It is time to install the new 32-bit controller board. Installing it in the old chassis should be straight forward!
Most things I do have already been planned to death in my head, so these things usually turn out with low severity surprises. This is not one of them. Things have gone south.
The Upgrade
The 32-bit board I’m using is the BigTreeTech SKR Mini E3 V3.0 (using the STM32G0B1 MCU). It has a lot more IO than the stock board:
- 2 more software controllable Fan headers
- Neopixel / WS2812
- Z Probe
- second Z Axis Motor Connector (single driver though)
- Extruder Endstop aka Filament runout Sensor
Still no USB-C :(
Ignore my little 3D printing scraps Altoids bin.

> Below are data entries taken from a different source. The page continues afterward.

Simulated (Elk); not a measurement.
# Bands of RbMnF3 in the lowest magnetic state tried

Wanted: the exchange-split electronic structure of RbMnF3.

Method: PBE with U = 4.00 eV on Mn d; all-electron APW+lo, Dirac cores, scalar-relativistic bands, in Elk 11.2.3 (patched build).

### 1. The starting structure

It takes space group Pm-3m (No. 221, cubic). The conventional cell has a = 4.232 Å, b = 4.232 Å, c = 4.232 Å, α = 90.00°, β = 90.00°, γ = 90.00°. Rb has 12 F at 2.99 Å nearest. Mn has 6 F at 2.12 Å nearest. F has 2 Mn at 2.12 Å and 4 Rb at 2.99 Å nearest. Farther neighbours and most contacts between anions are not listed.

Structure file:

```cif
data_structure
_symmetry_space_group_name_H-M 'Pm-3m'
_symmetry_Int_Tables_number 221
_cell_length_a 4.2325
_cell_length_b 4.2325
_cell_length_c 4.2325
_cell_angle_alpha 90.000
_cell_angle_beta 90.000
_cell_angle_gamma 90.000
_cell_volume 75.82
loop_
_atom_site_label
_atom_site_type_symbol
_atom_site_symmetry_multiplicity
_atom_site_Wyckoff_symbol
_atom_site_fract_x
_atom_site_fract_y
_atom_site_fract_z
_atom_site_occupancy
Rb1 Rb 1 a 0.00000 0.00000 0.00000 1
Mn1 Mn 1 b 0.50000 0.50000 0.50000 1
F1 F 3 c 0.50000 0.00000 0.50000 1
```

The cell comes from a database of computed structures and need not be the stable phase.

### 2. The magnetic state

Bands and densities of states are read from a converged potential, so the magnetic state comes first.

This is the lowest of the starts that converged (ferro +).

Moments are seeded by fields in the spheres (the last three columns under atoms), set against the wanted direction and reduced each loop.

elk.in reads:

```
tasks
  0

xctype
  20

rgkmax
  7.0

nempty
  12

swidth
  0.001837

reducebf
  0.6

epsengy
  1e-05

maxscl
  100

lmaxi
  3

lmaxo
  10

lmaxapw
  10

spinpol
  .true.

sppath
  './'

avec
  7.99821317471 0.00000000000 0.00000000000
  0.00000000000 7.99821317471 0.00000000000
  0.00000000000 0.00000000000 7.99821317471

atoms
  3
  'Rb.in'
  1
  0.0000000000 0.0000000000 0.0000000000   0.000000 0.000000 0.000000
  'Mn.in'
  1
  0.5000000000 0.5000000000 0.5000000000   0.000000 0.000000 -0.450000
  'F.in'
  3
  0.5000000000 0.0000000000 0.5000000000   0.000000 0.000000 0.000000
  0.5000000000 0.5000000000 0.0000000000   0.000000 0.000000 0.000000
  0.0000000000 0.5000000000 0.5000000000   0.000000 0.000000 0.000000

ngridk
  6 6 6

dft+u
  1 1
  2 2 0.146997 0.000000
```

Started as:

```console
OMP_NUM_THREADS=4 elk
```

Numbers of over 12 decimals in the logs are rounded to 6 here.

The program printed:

Connecting everything was major trouble, I had to reference the user guide and datasheet of the SKR Mini a lot. I also had to dig through my cable scraps to find some spare JST Connectors to splice to existing cabling for the fans. I also had to de-pin and switch the connections of one of the existing fan connectors.
Marlin - The Software
In honor to the stock 8-bit board, I split my Marlin configuration up into 8- and 32-bit. Because my 32-bit configuration will have a lot more features enabled compared to the 8-bit one.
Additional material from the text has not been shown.